Data
Various forms of data is stored within the CABLE SVN repository in addition to the CABLE source code:
- Tumbarumba test case
- User scripts to prepare or post-process data for/from CABLE
- Ancillary input data for CABLE: spatial data already formatted for CABLE to use as initial conditions and static data.
- Archival data
We propose to separate the CABLE source code from any other data so that the CABLE repository is only for CABLE itself and its documentation
Tumbarumba test case
The Tumbarumba test case is included with CABLE’s source code specific to offline simulations. This was done so people can simply get the source code, compile it and directly run the test case. Simple. However, it makes it very hard to distinguish which files are part of the source code and which are part of the experiment setup and output. It is a lot nicer to run experiments from a directory separate from the source code.
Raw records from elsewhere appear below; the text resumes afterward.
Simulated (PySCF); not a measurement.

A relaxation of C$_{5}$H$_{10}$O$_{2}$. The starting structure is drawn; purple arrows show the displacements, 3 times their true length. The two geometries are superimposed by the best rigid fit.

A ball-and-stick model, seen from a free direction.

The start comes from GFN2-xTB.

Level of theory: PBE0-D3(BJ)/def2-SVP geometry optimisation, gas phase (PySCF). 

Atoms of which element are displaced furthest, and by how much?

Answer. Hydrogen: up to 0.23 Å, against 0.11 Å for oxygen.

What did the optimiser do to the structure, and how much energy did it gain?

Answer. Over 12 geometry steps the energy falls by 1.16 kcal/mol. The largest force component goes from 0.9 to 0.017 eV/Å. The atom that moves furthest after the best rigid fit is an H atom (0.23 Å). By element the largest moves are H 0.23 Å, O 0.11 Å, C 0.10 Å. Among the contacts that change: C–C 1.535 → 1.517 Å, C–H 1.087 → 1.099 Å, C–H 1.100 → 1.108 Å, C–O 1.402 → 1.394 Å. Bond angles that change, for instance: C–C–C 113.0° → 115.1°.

We propose to move the Tumbarumba test case to a separate git repository. This repository would contain all the data needed to run CABLE at the Tumbarumba flux site. This method allows us to create a template for sharing test cases. We can then easily extend the collection of test cases for CABLE. The template would have to be adapted for spatial simulations as we wouldn’t share large datasets (e.g. meteorological forcing) via GitHub but it could follow the same principle.
In addition, on a shared server (at NCI for example), this setup offers the advantage it is then possible to provide a pre-compiled CABLE executable as a module for example and users don’t have to worry about the source code and can simply deal with the input information.
User scripts
There are currently no scripts distributed with the trunk version of CABLE. But other branches include various scripts in addition to the CABLE code.
For branches that need to be transferred to the GitHub CABLE repository, ideally, user scripts should be transferred to GitHub repositories.
Scripts used by a single user
In this case, the user can choose the solution they prefer. The only requirements are the scripts can not stay within the CABLE repository and the SVN repository will not stay around forever. The proposed solution in this case is for the user to move their scripts to repositories under their own GitHub account.
Scripts used and developed by a team
For these scripts, it is important to keep the possibility of collaborative development. We propose the developers of these scripts could move them to repositories under the CABLE LSM GitHub organisation.
Ancillary input data
This is the data that is stored under CABLE-AUX. We propose to manage this type of data like reference datasets following the standards for data management. This would allow us to satisfy two requirements:
- access to the data from any machine for anyone who wants to use CABLE
- versioning of the data independently from the CABLE source code
This will take some time to put in place. We propose to have a transition period when the CABLE code will be on GitHub while the ancillary data will still be sourced from the SVN repository (under CABLE-AUX).
Archival data
Some people may have used the CABLE repository as a means to archive their model setup to comply with journal requirements for example. This means we can not remove access to the SVN repository for some time. See the discussion about the future of the SVN repository for more details.
The proposal for the future is for users to use their institutional archival systems and/or GitHub and/or Zenodo.